As you can see, he's modeling himself on Dillinger and Bonnie and Clyde. And things turned out pretty well for them, right?
The Harder They Come doesn't have an amazing screenplay, but it floats by on the strength of its other qualities. Almost the entire film is handheld, giving it a documentary feel, which in a way, it is. Henzell didn't hire actors to pick through a garbage heap for this shot, he just let his camera roll.
The further Henzell gets from this kind of documentary feel, the more the film suffers; compare his footage of the dump to this shot, from the knife fight that for me, marks the film's low point.
The realism of the rest of the film drowns in terrible fake blood. The gunfights don't play very well either. That means the second half doesn't work nearly as well as the first, because Henzell has a lot of plot he has to move along, which isn't his strong suit. But in the first half, the realism pays off in narrative terms. Henzell doesn't spend a lot of time exploring Ivan's desire to be rich and famous, becahse he doesn't have to. He simply documents the vast gulf between the upper and lower class in Jamaica, and that does his work for him. All it takes is a few carefully chosen details: Ivan has a copy of Playboy in the burnt out car he's made his headquarters; the first thing he does when he gets to Kingston is go to a Spaghetti Western, he looks longingly at a Stratocaster in a display window. Clearly, Western materialism is not serving him well.
I'm not qualified to judge the relative accuracy of Perry Henzell's Kingston or Marcel Camus's Rio de Janeiro, but The Harder They Come feels a lot more real than Black Orpheus. It's not just the camerawork; Henzell also let his actors speak in unapologetically Jamaican patois, so you'll want to watch this with the subtitles on. And then, of course, there's the music. Just as Black Orpheus brought Latin American music to the states, this was the first taste Americans had of reggae music. And the soundtrack is amazing: Jimmy Cliff, Desmond Dekker, and Toots and the Maytals:
There's no Bob Marley and the Wailers on the soundtrack, but this created a market for "Catch a Fire." I would bet that many more people bought the soundtrack than saw the film, which is actually a pretty fair assessment of their relative merit. The soundtrack is a masterpiece, and the film isn't. But it's still well worth seeing, both for Jimmy Cliff's charismatic performance and Henzell's great footage of Jamaica.
My mother and father would probably disagree with that assesment. In all the time they were in Cambridge, they never crossed the street and bought a ticket. As far as I know, they never bought the soundtrack either. Maybe they didn't want to support the business that kept blocking their driveway, maybe they never found time, or maybe the dealbreaker was my dad's questionable taste in music.2 I like to think there's an alternate universe where they saw the movie, decided it appealed to them much more than The Paper Chase, and I had a very different childhood. But even if that's not how it would have played out, there's a shot in the movie that might have given them some perspective. It's of a corrugated fence on which someone has written:
DONT PISS U URINE
at this Gate
People are Living
There are worse things in life than a blocked driveway, after all.

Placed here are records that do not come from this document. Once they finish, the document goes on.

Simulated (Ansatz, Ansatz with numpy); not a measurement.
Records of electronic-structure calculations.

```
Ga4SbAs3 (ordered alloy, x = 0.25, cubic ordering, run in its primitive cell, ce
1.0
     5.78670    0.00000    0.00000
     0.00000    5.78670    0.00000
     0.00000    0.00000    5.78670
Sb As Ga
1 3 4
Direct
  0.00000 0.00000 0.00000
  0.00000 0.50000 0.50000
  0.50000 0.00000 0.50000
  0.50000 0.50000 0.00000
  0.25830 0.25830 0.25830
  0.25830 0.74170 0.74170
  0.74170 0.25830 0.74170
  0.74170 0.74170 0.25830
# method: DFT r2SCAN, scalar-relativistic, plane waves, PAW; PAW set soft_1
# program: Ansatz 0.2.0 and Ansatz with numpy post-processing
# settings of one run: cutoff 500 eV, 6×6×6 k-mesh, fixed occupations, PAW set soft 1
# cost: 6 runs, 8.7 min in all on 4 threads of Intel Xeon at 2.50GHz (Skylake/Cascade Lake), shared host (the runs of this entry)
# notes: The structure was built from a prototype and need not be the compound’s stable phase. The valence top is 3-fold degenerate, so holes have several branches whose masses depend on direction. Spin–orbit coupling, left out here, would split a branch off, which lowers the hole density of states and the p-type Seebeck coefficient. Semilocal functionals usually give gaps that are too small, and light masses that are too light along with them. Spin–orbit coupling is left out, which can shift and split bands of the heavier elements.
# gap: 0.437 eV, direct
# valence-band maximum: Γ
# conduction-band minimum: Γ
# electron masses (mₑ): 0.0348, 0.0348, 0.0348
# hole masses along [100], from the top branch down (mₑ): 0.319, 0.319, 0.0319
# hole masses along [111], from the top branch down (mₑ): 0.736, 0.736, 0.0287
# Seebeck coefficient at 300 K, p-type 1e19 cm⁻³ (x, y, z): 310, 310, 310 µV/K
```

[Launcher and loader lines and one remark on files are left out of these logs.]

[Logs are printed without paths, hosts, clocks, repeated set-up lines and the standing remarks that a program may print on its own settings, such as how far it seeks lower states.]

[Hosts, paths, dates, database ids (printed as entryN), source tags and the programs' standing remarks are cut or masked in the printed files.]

- The Harder They Come was nearly remade between 2003 and 2006 on three different occasions, with three different stories and three different stars. Sara Risher, one-time President of Production at New Line Cinema and now independent producer, brought the project to New Line. She was kind enough to sit down and talk with me about its various incarnations; together, they form a nice object lesson in the vagaries of the development process. Though she acknowledged that some of the qualities of the original would be difficult to reproduce, she made a convincing case that the basic outline of the story was timeless enough to be adaptable. The music industry certainly hasn't gotten any less rapacious since 1973. But because the original relies heavily on Jimmy Cliff's charisma, the main task was attaching someone who could carry the movie: an actor who could sing or a singer who could act. Three people were involved at various times:
Mos Def: This version was set in New York City and was to feature dancehall/hip-hop crossovers on the soundtrack. Bryan Goluboff wrote the script, which addressed some of the weaknesses of the original story. For one thing, Goluboff finessed the moment in Henzell's film where Ivan abruptly becomes a cop-killer. I also liked the last image, which would have used a police helicopter's spotlight to directly link Ivan's criminal career to show business. The film had a greenlight, but Mos Def dropped out to make 16 Blocks.Today, New Line's option has lapsed and the rights have reverted to the Henzell estate (Perry Henzell, a friend of Risher's, died in late 2006). But Risher has the right of first refusal for any future remake, so she may still manage to get it to the screen.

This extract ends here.